Postgres HA and split brain


#1

Hi,

probably a question for @carbonin. I just watched the Sprint 46 review and noticed the Postgres HA feature. Very nice!!

I was wondering how it deals with network partitions. Say that a network partition occurs where some appliances and the master get separated from other appliances and the slave. How does it prevent the slave being promoted to master while the original master may still be accepting writes?

Thanks,
Geert


#2

So the logic for when/where to fail the database over is handled by repmgrd. You can take a look at the documentation here.

I think what you’re looking for is the section on “witness servers” which allow a particular network segment to determine whether they have the “voting majority” and should promote a local server.

This has a few implications for our implementation.

  1. We don’t yet have an interface for creating a witness server (but this is planned)
  2. The logic to determine which database the app points to is dependent on losing connection to the original master.

This means that if we have application servers on both of the network segments, we need some more logic to determine what to do in that scenario. This has not yet been addressed because we don’t have a very satisfying answer to that question. For now I would suggest keeping the application servers on a single network segment if at all possible so that they will always have a consensus on what database they are pointing to. When we have a method for servers to communicate without using the database, this problem will be much easier to tackle.

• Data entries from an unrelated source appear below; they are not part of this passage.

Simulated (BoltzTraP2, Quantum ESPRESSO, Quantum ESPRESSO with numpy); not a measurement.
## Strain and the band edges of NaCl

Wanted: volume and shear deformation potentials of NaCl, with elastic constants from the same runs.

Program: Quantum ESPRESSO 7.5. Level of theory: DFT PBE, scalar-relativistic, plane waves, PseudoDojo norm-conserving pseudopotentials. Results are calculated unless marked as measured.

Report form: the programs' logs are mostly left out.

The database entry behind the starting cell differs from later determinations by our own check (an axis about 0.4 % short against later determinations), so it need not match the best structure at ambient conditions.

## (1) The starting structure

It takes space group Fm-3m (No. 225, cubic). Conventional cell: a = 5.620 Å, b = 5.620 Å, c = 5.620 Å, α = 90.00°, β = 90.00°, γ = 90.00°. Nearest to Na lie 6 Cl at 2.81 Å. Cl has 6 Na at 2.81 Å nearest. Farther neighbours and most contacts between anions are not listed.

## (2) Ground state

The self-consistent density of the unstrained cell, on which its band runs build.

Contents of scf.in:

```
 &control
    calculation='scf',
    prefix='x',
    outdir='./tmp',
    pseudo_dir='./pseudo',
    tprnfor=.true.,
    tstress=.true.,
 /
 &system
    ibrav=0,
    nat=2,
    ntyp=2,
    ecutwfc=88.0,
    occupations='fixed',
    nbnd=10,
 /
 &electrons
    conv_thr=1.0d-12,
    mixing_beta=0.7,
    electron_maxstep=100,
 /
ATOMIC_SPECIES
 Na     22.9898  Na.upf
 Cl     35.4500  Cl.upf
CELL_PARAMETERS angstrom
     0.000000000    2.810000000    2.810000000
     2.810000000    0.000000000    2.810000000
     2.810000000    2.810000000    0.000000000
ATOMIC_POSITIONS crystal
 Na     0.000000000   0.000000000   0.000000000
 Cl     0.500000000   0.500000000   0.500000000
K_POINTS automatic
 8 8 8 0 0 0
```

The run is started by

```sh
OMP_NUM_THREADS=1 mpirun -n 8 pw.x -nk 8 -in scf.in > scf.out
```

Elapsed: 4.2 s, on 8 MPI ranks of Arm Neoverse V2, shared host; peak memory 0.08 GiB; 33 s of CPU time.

The second thing that you may be interested in is STONITH. We haven’t tackled this yet because how to take down a “misbehaving” node is very infrastructure specific and difficult to generalize for all use cases. What I would suggest is injecting a script that runs as the promote_command configured for repmgrd that will handle STONITH as well as promoting the local node.

TLDR;
These are really difficult problems to solve, and we have to solve them in a way that can be generalized to many different virtualization and networking scenarios. But, we’re working on it :slight_smile:


#3

Thanks @carbonin.

These are really difficult problems to solve, and we have to solve them in a way that can be generalized to many different virtualization and networking scenarios. But, we’re working on it

Yup, it’s definitely not trivial. I had a look at the repmgr documentation. It looks like currently there is no protection against split brain. That’s probably something worth documenting as it could lead to loss of data.

I had a look at the witness stuff, but I wasn’t able to figure out how it protects against split brain given that the database doesn’t check if it has quorum before accepting writes (or does it?)

STONITH/fencing would definitely deal with split brain. But in case of a network partition it may not work unless you’ve got an independent network connection. It’s the classical CAP tradeoff where the customer has to choose between availability or consistency.


#4

This section actually explains that repmgrd does need a “voting majority” in order to promote a master. So using a witness server would solve that, but agreed, STONITH is really the only sure way to go if you can configure it.